Israeli NGOs used maximal moral language to describe Jewish attackers in Jab’a, yet framed Hamas’s Oct 7 massacre in abstract, softened terms. The contrast reveals a deep asymmetry in how they narrate Jewish victimhood and Jewish culpability.

Israeli NGOs: The Pogrom They Saw and the One They Didn't

After the 17 November 2025 attack in the Palestinian village of Jab’a, several Israeli NGOs quickly labeled the incident a pogrom, an act of terror, and even compared the attackers to Hamas’s Nukhba commandos. Yet these same organizations avoided such language after the October 7, 2023 massacre, despite its scale and brutality. This article examines how NGOs framed Jewish violence versus Hamas violence and what those choices reveal.


After the 17 November 2025 attack in the Palestinian village of Jab’a, Peace Now posted early and described the incident as state‑backed terror. They accused settlers of arson and severe property damage, helping establish one of the harshest moral frames applied to the event. Their language was categorical, immediate, and morally maximalist.

The contrast with their response to October 7, 2023 could not be sharper. On that day, Hamas murdered approximately 1,200 people, burned families alive in their homes, and abducted 251 civilians to Gaza. Yet Peace Now’s first post after the massacre avoided naming Hamas altogether. Instead, they framed the catastrophe in abstract political and moral terms, focusing on “vision,” “responsibility,” and “concepts,” rather than on perpetrators, atrocities, or victims.

This asymmetry is not incidental. Peace Now’s English‑language messaging regularly labels settlers as “terrorists” and describes their actions as “state‑backed terror.” This is how they delegitimize settlers in international eyes, and they are entirely comfortable using that terminology abroad. But their Hebrew messaging after Jab’a went even further.

The word “pogrom” carries specific weight in Israel. It describes organized mob violence against Jews. Applying it to settler attacks is already charged. But Peace Now escalated further in Hebrew, and only in Hebrew, equating the Jab’a attackers with the Nukhba commandos who led the Oct 7 massacre. They used a slangy, Hebraized plural — נוכבות — a term that exists entirely within Israeli social discourse. Israelis immediately hear “Nukhba” in it because the word has been seared into national consciousness since the massacre. The subtext is unmistakable. But anyone outside Israeli life, however fluent their Hebrew, would likely miss the reference. The term does not appear in dictionaries; even Google Translate cannot process it.

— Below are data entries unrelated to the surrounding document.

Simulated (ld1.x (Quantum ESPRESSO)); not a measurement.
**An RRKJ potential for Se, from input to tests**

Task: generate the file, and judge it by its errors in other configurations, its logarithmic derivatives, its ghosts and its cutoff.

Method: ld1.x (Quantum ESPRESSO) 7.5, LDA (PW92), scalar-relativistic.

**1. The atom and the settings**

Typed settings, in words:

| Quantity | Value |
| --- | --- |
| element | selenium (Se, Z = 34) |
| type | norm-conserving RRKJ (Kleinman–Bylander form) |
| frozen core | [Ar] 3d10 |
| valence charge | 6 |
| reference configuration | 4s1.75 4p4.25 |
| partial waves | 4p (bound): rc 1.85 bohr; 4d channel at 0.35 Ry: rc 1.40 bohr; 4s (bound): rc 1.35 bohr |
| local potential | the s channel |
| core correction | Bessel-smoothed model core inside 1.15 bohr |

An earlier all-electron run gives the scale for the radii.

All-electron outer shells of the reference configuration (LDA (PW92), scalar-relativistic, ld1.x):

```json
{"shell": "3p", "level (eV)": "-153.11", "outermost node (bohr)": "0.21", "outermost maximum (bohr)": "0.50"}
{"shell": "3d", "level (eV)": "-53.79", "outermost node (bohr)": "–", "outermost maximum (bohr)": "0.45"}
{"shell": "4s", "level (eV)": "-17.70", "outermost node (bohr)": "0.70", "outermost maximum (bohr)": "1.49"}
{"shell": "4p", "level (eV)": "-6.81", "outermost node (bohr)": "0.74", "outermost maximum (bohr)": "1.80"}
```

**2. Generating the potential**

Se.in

In English posts about the same incident, Peace Now never used an equivalent loaded term. The coded language was reserved for Israelis alone. Reading it two years after Oct 7, the emotional resonance is immediate and devastating. It is difficult to believe an Israeli NGO would go this far, and I checked the text repeatedly before including it here.

Their first post after Oct 7 featured a photo of Noa Argamani’s father pleading for his daughter’s return — with no mention of Hamas, who was holding her. The contrast between the images accompanying their first Jab’a and Oct 7 posts is striking.

Peace Now represents the extreme end of a broader pattern. But the split between how Jewish versus Hamas violence is framed appears across all six NGOs examined in this series: B’Tselem, Rabbis for Human Rights (RHR), Standing Together, Tag Meir, and Zazim. Across the board, Jewish attackers receive maximal moral language; Hamas receives passive, abstract, or conceptual language.

The differences in RHR’s posts are equally stark. Their first Jab’a post featured a graphic video of a burned vehicle and direct attribution of Jewish “terror.” Their first post after Oct 7 contained no images at all, despite the abundance of available documentation. Instead, they posted a polemic about political vision, shared responsibility, and the need to rethink “failed concepts.”

This is especially striking given that RHR’s CEO, Avi Dabush, spent nearly nine hours in his safe room in Kibbutz Nirim during the Oct 7 attack, with Hamas terrorists all around. One might have expected this terrifying experience to influence his language. It did not.

As documented in previous articles in this series, vehicles were burned in Jab’a; however, no photographic evidence of burned homes emerged, even when NGO members visited four days later with ample opportunity to document fire damage. Yet the language of “burned homes” persisted.

In one video, Dabush stands inside a home showing nothing worse than a broken window while narrating claims of homes having been burned. Meanwhile, homes were burned in the Gaza Envelope on Oct 7 — the very homes Peace Now did not call a pogrom, and the burned structures RHR described in terms of “failed concepts” and “political vision.”

None of the six NGOs used the word “pogrom” for Oct 7 in the first week after the massacre.